Thread: urgent: upgraded to 8.2, getting kernel panics
Ok, This may the wrong place to look for answers to this, but I figured it couldn't hurt...so here goes: On friday we upgraded a critical backend server to postgresql 8.2 running on fedora core 4. Since then we have received three kernel panics during periods of moderate to high load (twice during the pg_dump backup run). Platform is IBM x360 series running SCSI, software raid on the backplane. After the first crash we yum updated the system which obviously did not fix the problem. I was leaning hardware problem until this last time and I was able to catch the following off the terminal: BUG: spinlock recursion CPU0 postmaster...not tainted. bunch of other stuff ending in: Kernel Panic: not syncing: Bad locking One of the other developers snapped a picture of the kernel panic with his digital camera and is going to send over the pictures when he gets home this evening. Has anybody seen any problem like this or have any suggestions about possible resolution...should I be posting to the LKML? Any suggestions are welcome and appreciated. At this juncture we are going to downgrade the postmaster back to 8.1 and see if that fixes the panics. If it doesn't this discussion is over but if it does we are extremely curious about looking for a fix for this issue...we have about 8 weeks of development that is on hold until we can put a 8.2 server in production. Management has already authorized a new server but they want a 100% guarantee this is going to fix the problem. thanks in advance, merlin
On Fri, 2007-02-23 at 17:14 -0500, Merlin Moncure wrote: > BUG: spinlock recursion CPU0 postmaster...not tainted. <snip> > Has anybody seen any problem like this or have any suggestions about > possible resolution...should I be posting to the LKML? AFAIR (+ some quick Googling), this is related to a problem in kernel. You may need to update to a newer Fedora release since FC4 is not supported anymore :(. Even if you report to LKML, they will probably suggest you using a newer kernel. However, I think system will not let you compile a new kernel and panic again during a high load... So... If you have a free space, install a newer Fedora release on this system, mount the existing $PGDATA and try if this fixes the problem... -- Devrim GÜNDÜZ PostgreSQL Replication, Consulting, Custom Development, 24x7 support Managed Services, Shared and Dedicated Hosting Co-Authors: plPHP, ODBCng - http://www.commandprompt.com/
Attachment
"Merlin Moncure" <mmoncure@gmail.com> writes: > On friday we upgraded a critical backend server to postgresql 8.2 > running on fedora core 4. Umm ... why that particular choice of OS? Red Hat dropped update support for FC4 some time ago, and AFAIK the Fedora Legacy project is not getting things done. How old is the kernel you're using? > At this juncture we are going to downgrade the postmaster back to 8.1 > and see if that fixes the panics. Even assuming that Postgres is related to the panics, I don't think you will find anyone maintaining that a kernel panic is not the kernel's problem. If an application *is* able to provoke a kernel panic, the standard description of the problem would be "critical kernel security flaw". regards, tom lane
On 2/23/07, Tom Lane <tgl@sss.pgh.pa.us> wrote:
I vaguely remember running into spinlock problems with FC4 and it wasn't due to PostgreSQL. We didn't have database running on FC4.
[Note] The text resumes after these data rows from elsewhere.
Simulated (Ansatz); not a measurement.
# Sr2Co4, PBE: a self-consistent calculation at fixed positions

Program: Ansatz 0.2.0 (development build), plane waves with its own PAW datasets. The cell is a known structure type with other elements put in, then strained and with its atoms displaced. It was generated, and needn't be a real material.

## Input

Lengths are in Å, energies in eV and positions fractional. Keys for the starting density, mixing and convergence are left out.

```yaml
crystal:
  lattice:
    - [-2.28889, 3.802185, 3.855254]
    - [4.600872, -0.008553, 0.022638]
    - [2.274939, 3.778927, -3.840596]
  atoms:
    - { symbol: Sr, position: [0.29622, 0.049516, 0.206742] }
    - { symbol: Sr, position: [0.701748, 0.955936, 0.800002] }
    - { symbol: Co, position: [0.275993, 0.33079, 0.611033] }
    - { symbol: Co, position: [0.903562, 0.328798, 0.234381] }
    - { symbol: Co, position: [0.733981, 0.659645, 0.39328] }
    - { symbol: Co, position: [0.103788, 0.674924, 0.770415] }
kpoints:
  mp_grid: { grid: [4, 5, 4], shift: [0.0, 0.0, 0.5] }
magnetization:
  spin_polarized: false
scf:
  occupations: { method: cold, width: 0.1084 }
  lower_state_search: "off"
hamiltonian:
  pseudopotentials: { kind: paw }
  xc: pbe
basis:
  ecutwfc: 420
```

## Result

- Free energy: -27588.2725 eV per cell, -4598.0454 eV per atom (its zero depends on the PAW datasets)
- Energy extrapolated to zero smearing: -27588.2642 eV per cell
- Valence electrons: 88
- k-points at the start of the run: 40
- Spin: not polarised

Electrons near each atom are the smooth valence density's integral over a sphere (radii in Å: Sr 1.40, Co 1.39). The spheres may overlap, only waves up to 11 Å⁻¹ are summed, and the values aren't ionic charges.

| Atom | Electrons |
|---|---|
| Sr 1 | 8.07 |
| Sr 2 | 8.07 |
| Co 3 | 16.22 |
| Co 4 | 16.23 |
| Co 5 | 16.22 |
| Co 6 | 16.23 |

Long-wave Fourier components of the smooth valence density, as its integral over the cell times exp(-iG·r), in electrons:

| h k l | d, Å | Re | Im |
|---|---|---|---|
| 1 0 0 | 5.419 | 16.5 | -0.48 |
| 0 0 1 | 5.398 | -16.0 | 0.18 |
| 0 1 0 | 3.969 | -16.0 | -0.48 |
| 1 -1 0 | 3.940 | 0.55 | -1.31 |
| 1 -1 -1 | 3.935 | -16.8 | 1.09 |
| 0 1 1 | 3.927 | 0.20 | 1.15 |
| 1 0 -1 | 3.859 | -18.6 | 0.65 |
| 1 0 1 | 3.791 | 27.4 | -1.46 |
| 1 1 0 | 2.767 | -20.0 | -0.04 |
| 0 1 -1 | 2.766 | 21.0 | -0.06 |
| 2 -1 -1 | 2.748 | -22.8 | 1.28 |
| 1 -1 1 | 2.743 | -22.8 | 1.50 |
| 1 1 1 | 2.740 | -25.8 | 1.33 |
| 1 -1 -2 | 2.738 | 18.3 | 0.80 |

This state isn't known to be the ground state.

If you are running a critical server you should switch to atleast CentOS.
"Merlin Moncure" <mmoncure@gmail.com> writes:
> On friday we upgraded a critical backend server to postgresql 8.2
> running on fedora core 4.
Umm ... why that particular choice of OS? Red Hat dropped update
support for FC4 some time ago, and AFAIK the Fedora Legacy project
is not getting things done. How old is the kernel you're using?
> At this juncture we are going to downgrade the postmaster back to 8.1
> and see if that fixes the panics.
Even assuming that Postgres is related to the panics, I don't think you
will find anyone maintaining that a kernel panic is not the kernel's
problem. If an application *is* able to provoke a kernel panic, the
standard description of the problem would be "critical kernel security
flaw".
I vaguely remember running into spinlock problems with FC4 and it wasn't due to PostgreSQL. We didn't have database running on FC4.
If you are running a critical server you should switch to atleast CentOS.
On 2/23/07, Tom Lane <tgl@sss.pgh.pa.us> wrote: > "Merlin Moncure" <mmoncure@gmail.com> writes: > > On friday we upgraded a critical backend server to postgresql 8.2 > > running on fedora core 4. > > Umm ... why that particular choice of OS? Red Hat dropped update > support for FC4 some time ago, and AFAIK the Fedora Legacy project > is not getting things done. How old is the kernel you're using? Linux mojo 2.6.17-1.2142_FC4smp #1 SMP Tue Jul 11 22:57:02 EDT 2006 i686 i686 i386 GNU/Linux Unfortunately, the decision about which kernel to run is more or less out of my hands. I would personally really dislike fedora and would much prefer to be running centos/redhat as. That said, your comments and those of others are very helpul in regards to fixing that. we tried update to the latest via yum update with no help. as promised, here is the best photo of the panic we could get: http://img144.imageshack.us/my.php?image=dumpic6.jpg We did an emergency downgrade to 8.1 and will monitor the situation...the decision to get a new server has already been made and hopefully it will be on a more stable platform. big thanks to all who took a few minutes out of their day to lend a hand. merlin
Hi, On Mon, 2007-02-26 at 08:24 -0500, Merlin Moncure wrote: > we tried update to the latest via yum update with no help. As Tom stated, FC4 is no more supported; therefore you won't be able to get newer kernel via yum. > as promised, here is the best photo of the panic we could get: > http://img144.imageshack.us/my.php?image=dumpic6.jpg ...bad locking... The picture reminded me a SCSI driver bug in older kernels -- I google'd again now and I saw a post that says "native drivers are being used in FC5+ kernels". If this is the real case, you may hit the problem sometime later. Upgrading OS will probably solve your problem; since there is no way to upgrade FC4 kernel unless you want to compile kernel source on your system. Regards, -- Devrim GÜNDÜZ PostgreSQL Replication, Consulting, Custom Development, 24x7 support Managed Services, Shared and Dedicated Hosting Co-Authors: plPHP, ODBCng - http://www.commandprompt.com/
Attachment
On Fri, Feb 23, 2007 at 18:14:25 -0500, Tom Lane <tgl@sss.pgh.pa.us> wrote: > "Merlin Moncure" <mmoncure@gmail.com> writes: > > On friday we upgraded a critical backend server to postgresql 8.2 > > running on fedora core 4. > > Umm ... why that particular choice of OS? Red Hat dropped update > support for FC4 some time ago, and AFAIK the Fedora Legacy project > is not getting things done. How old is the kernel you're using? The Fedora Legacy project is officially gone now.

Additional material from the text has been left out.